Condemning Modernity

O tempora o mores! Thus did Cicero famously lament the affairs of men in his own day. And while the First Catiline Oration might seem a strange place to begin a piece on condemning modernity (it being part of antiquity, after all), there is a peculiar appropriateness. Cicero lamented that Catiline had not been executed, even though there was much evidence against him as a conspirator against the Republic; whereas, in Rome’s earlier history, comparatively flimsy evidence for treason had been seen as grounds for execution. If we replace “execution” with “condemnation,” and if we consider how heresies and heretics in our own day get such an easy pass, we can shout with Cicero, “Oh what times! Oh what customs!”

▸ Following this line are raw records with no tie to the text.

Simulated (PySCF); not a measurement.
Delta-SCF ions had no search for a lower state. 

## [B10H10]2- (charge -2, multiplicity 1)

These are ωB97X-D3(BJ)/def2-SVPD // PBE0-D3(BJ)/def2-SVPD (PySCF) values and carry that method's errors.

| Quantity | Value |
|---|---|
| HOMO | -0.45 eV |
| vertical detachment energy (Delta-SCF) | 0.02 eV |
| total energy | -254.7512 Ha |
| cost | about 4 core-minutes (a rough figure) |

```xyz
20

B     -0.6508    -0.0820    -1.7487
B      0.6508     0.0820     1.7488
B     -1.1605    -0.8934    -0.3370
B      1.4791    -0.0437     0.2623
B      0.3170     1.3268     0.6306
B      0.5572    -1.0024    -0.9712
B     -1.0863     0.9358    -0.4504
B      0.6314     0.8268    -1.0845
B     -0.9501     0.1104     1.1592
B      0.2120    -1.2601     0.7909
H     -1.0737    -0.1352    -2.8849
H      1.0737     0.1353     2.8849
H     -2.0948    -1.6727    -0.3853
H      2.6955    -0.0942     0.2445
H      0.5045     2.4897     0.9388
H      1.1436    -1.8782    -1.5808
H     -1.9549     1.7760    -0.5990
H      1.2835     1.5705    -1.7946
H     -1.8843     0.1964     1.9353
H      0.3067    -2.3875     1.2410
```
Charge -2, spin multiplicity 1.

Having previously given a little catalogue of “Evil -ISMS and other Boogeymen of Modern Thought,” I now purpose to show how the Church responded to these boogeymen when they reared their ugly heads. In doing so, I will reference primarily the Popes, but also other great thinkers of the nineteenth century — called by a wise man, “the Great Nineteenth.”

The ideologies we catalogued found themselves largely condemned or strongly censured by a series of pontifical acts from Gregory XVI (1831-1846), Blessed Pius IX (1846-1878), and Leo XIII (1878-1903). It is chiefly these papal interventions, mostly concentrated in Blessed Pio Nono’s long reign, which justify the claim sometimes made that the Catholic Reformation (or Counter-Reformation) came to its complete flowering in the nineteenth century.

Pope Gregory XVI condemned the indifferentism of Félicité de Lamennais in the encyclical Mirari Vos (August 15, 1832) and again in Singulari Nos (June 25, 1834). He also received the submission of a French priest named Louis Eugene Bautain, who had held various errors regarding faith and reason called Fideism and Traditionalism. These were religiously motivated forms of skepticism. Included in that penitent’s profession of faith were the notions that reason can prove the existence of God, that the miracles of Our Lord are still viable proofs for the Gospel, and that human reason can and should lead us to faith, even though original sin has weakened our mental clarity.

Blessed Pius IX returned to the theme of faith and reason several times in his pontificate, reissuing the condemnations of rationalism while asserting the capacity of the intellect to know truth (against Kantianism and skepticism). The encyclical Qui Pluribus (November 9, 1846), the Syllabus of Modern Errors (December 8, 1864), and Vatican I’s Dei Filius (April 24, 1870) were among the vehicles for this. Pio Nono also condemned rationalism and indifferentism in Singulari Quadem (Dec. 9, 1854) and Quanto Conficiamur (August 10, 1863). In the encyclical, Quanta Cura (December 8, 1864), he condemned Naturalism, Communism, and its close ally, Socialism.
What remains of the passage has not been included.